EESC in the front rank of EU institutions: 40% of the EU budget should be earmarked for climate change

Financing climate change

Shortly after the UN's Intergovernmental Panel on Climate Change (IPCC) report of 8 October urging countries to massively shift towards a new paradigm, the European Economic and Social Committee (EESC) has adopted an opinion arguing for a "finance-climate pact" to ensure the financing of the necessary transitions. With the EU budget for the period 2021/2027 about to be adopted, the EESC tables the most ambitious proposal among the EU institutions: 40% of the EU budget should be devoted to the fight against climate change and its consequences, be it environmental, economic or social. 

There will be no jobs and no entrepreneurship on a dead planet. It is up to us to avoid this nightmare scenario and we need to act now, says the EESC in its own-initiative opinion on European Finance-Climate Pact adopted on 17 October

While we believe that climate change is one of the biggest threats to human beings and our planet, we also see the opportunities emerging from the need to change Europe's economy to a sustainable one, says Rudy de Leeuw, rapporteur for the opinion. While we believe that climate change is one of the biggest threats to human beings and our planet, we also see the opportunities emerging from the need to change Europe's economy to a sustainable one, says Rudy de Leeuw, rapporteur for the opinion.
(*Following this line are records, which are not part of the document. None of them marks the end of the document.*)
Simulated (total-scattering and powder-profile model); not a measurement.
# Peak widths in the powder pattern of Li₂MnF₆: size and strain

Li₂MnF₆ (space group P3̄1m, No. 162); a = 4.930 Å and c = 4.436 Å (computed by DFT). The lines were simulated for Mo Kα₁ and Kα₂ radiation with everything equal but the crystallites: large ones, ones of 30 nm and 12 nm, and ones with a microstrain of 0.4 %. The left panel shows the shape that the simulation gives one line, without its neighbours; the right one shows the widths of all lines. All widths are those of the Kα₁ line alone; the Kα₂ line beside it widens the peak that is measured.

According to the French Agency for the Environment and Energy Management (ADEME), the fight against climate change could lead to a net increase in jobs of five to six million by 2050; and the European Commission predicts three million additional jobs in the renewable energy sector by 2020.

Let's stop backward-looking national thinking and instead face the challenges ahead, seizing the opportunities to promote a sustainable model that helps to effectively combat inequality and to strengthen democracy. This cannot be achieved by any single Member State alone: it needs Europe to act collectively.

Investment in real economy

The European Commission and the European Court of Auditors estimate that EUR 1 115 billion need to be allocated each year in Europe to fight climate change and its effects.

With the finance-climate pact we want to redirect the vast amounts of money – currently flowing into financial bubbles – into the real economy. This includes more investment in innovation and R&D, with a special focus on energy transition, the circular and collaborative economies and automation in order to prevent the decline of quality jobs, underlines Mr de Leeuw. We are convinced that in the longer run, only those who green their economy will stay at the top of the world market. We Europeans can become the leaders of this development.

Europe needs a plan and the necessary financial instruments

The finance-climate pact requires the establishment of a clear and predictable European policy framework over the longer term, with a view to ensuring planning security for investments. The next multiannual financial framework (2021-2027) must promote sustainable economic development and high-quality jobs by contributing to the transition to a low-carbon economy by 2050. The EU budget devoted to the fight against climate change and its consequences should shift from the current 25 % or 30% (respectively Commission and European Parliament proposals) to reach 40%.

The EIB to become a major green investor

The EIB's work should be stepped up, not only in terms of volume, but also of its capacity to take on more risk. Extending the Juncker Plan to projects under the finance-climate pact, for instance, would allow the EIB to make use of the guarantee for the European Fund for Strategic Investments.

Consideration should also be given to the EIB becoming the bank for sustainable development, mainly financing the energy transition, ecological mobility and innovation and moving away from financing traditional projects. Green projects should be earmarked in line with a new European taxonomy.

The circular economy as well as investments in the energy efficiency of buildings need to be encouraged.

The transition must be economically, socially and environmentally sustainable

In order to promote sustainable projects and identify areas in which investments can have the most positive environmental and economic impact, the EESC supports the development of a unified EU classification system (taxonomy). Green labels should be granted to investments that comply with the EU taxonomy and the highest sustainability standards, with a view to ensuring the positive earmarking of investments.

The EU should not only encourage cooperation between Member States, but also align its own policies with the aim of supporting shared prosperity for European entrepreneurs, workers and individuals.

In each trade agreement, social and environmental clauses should be completed by a binding commitment to the Paris Agreement.

Nobody must be left behind, this is the EESC's credo, aligned with the UN 2030 Sustainable Development Agenda. It is crucial that SMEs as well as cooperatives and small organisations at all local levels have access to finance and R&D. In order to guarantee a fair social transition, part of the funding should be allocated to an adjustment fund for regions and workers affected by the sectors in transition. The EESC proposes to earmark a substantial part of the European Cohesion Fund to climate objectives and their positive socio-economic benefits.